Late spring in Oslo, Ontario. The annual Ibsen Festival begins with auditions, then rehearsals, and, finally, performances.

This year, the Ibfest features productions of five classic plays: The Twins, a renaissance play in the, er, tradition of Shakespeare; Virtue Slandered, a restoration comedy in the, um, fashion of Sheridan; The Raj, a nineteen century look at those quirky, madcap, but well-meaning Brits in a backward society (it’s a musical!); Pantilous in Crete, a classic Greek tragedy about an Athenian, having offended Zeus, who is doomed to live a life of horrors; and the Canadian classic, Frozen Wheat, about a Quebucois couple stranded on the prairies in the dead of winter, their son growing up Anglais, their daughter pregnant, with relatives from Newfoundland causing havoc and humorous but touching situations.

The actors in the company include (among many others) Dirk Hart, the gorgeous American film star, making an attempt at serious theatre; Simon Webber-Douglas, Canadian-born but British-trained, which makes him almost good; and Julia Hudson, talented, Canadian-born and trained, and the target of the Ibfestos sarcasm, sadism, and cruelty.

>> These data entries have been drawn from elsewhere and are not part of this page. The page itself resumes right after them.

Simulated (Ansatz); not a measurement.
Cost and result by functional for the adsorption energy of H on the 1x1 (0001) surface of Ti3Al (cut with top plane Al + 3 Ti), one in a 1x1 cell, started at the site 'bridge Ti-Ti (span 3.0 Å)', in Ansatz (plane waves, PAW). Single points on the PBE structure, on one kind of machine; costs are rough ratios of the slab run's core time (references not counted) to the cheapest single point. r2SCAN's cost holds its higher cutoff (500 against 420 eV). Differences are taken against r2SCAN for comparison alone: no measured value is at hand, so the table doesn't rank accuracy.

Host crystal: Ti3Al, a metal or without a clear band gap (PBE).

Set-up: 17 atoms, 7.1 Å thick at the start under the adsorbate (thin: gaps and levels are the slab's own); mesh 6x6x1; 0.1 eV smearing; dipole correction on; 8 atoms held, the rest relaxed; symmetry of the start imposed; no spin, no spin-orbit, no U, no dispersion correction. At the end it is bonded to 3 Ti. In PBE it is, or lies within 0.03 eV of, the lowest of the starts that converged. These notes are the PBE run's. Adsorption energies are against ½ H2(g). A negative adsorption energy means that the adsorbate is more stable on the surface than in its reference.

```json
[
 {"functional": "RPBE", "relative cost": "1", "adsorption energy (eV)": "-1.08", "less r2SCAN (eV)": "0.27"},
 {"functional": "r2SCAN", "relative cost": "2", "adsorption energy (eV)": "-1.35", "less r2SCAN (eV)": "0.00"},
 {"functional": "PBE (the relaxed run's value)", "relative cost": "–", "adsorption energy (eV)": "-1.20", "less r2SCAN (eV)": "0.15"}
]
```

Antony Manley-Dunn presides over the Ibfest as one imagines Cecil Rhodes did the continent of Africa.

Claptrap is a grand satire of the colonial mentality that governs the theatre festivals of Canada. Anyone who has worked at, performed in, been to, or even heard about the Stratford or Shaw festivals will laugh heartily and with recognition.

Although a play, Claptrap reads much like a comic novel; here is Tom Wood’s description of the development of the festival:

Oslo’s biggest claim to fame before the Festival was the Hastverk Fish Pickling Plant (Herring and Smelt). When the town was floundering in the early 1960s, the city fathers hit upon the idea of having a summer festival of Norwegian culture. Dancing, food, sports, and the community players performed A Doll’s House at the town hall. The cultural festival failed miserably, but the play was a modest success. The town fathers decided to follow in the footsteps of two other theatrical festivals and gussied up the town to look more period. 1850s Norway, to be exact. Local businesses slapped on facades and adopted Ibsenesque names: the hair salon became Hedda Hair; the pub, Gabbler’s; the funeral parlor, Ghosts; the hotel and convention centre, Gynt Pier Inn.